Tuesday wasn’t a great day for me. The anxiety, depression, and loneliness I wrote about, combined with the stress of some adulty things I need to get done, hit me hard in the morning and I hate a wee freakout. I mood my swung around all day, feeling good about myself, feeling terrible about myself, feeling good about myself, feeling terrible about myself…I was a yo-yo man, always up and down.
And then, that evening, I put on my primary go-to song for bolstering my self-esteem, “The Game” by Echo & the Bunnymen. It’s not a fist-pumping rock anthem, more pop poetry, wide-eyed whimsy and dreamy determination. It’s not even from the Bunnymen’s best (or my favorite) album. (In fact, I’d go so far as saying it’s one of their worst, filled mostly with overproduced songs that aren’t the bands usual caliber. But even their worst album is better than most other bands’ work.) and “The Game” has always been magical to me, especially the lyrics of proud defiance. Listening to it again brought back feelings of confidence, hope, boldness, and a lack of concern for what naysayers tell me. (The biggest naysayer is, of course, my own low self-esteem, and the anxiety and depression that egg it on.) I felt more like the Josh I want to be. I felt like I’d…come home.

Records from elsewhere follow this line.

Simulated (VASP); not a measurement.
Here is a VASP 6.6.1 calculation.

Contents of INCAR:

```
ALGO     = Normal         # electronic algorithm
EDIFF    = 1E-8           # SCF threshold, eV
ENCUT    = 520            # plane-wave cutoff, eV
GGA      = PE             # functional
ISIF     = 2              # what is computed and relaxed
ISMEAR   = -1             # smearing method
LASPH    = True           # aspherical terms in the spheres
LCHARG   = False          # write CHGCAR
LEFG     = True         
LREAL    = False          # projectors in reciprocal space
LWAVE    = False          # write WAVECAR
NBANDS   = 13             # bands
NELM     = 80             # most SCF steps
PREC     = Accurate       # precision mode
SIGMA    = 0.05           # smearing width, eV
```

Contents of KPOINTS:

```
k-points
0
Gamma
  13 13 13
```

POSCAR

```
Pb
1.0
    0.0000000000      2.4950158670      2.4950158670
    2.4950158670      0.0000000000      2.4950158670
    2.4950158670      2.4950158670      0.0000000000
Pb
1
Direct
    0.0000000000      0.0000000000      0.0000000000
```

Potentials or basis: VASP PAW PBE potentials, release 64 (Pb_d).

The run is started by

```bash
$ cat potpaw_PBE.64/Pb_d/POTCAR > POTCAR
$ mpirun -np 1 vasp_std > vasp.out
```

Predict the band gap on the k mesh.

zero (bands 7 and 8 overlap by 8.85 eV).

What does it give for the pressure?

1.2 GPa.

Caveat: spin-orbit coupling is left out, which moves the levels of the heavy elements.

I moved a lot growing up. From grade school through high school, I went to eight different schools in six different states and two countries. I moved again to go to college and moved frequently after college. I’ve lived in Kansas City more than any other place, but that’s not all at one time, moving away and coming back a number of times. And even with all the time spent here, I still don’t feel like Kansas City is my home. I don’t feel like any place in the world is my home. There are places I feel particularly comfortable, places I feel drawn to, but there’s no one place I feel I have roots buried in. I’m sure I’m not alone in this, but for me, home is a state of mind, a place within myself where I feel…not just comfortable, but centered, confident, so full of wonder, hope, enthusiasm, and magic I might burst. That’s where my roots are.
Lately I’ve been feeling so lost, overwhelmed by a lot of life stress, summer depression, social anxiety. I’ve looked at photographs of myself when I was younger and wondered what happened to that dream-eyed boy who was still dealing with loads of messy head stuff but still managed to stumble through life with a sense of “this is who I am and I’m good this way.” I miss living in that mental space and I’ve felt cut off from it. But there are songs and albums, movies and TV show episodes, comics and books that help bring me back to there, where I’m walking out in bluer skies. So there’s hope.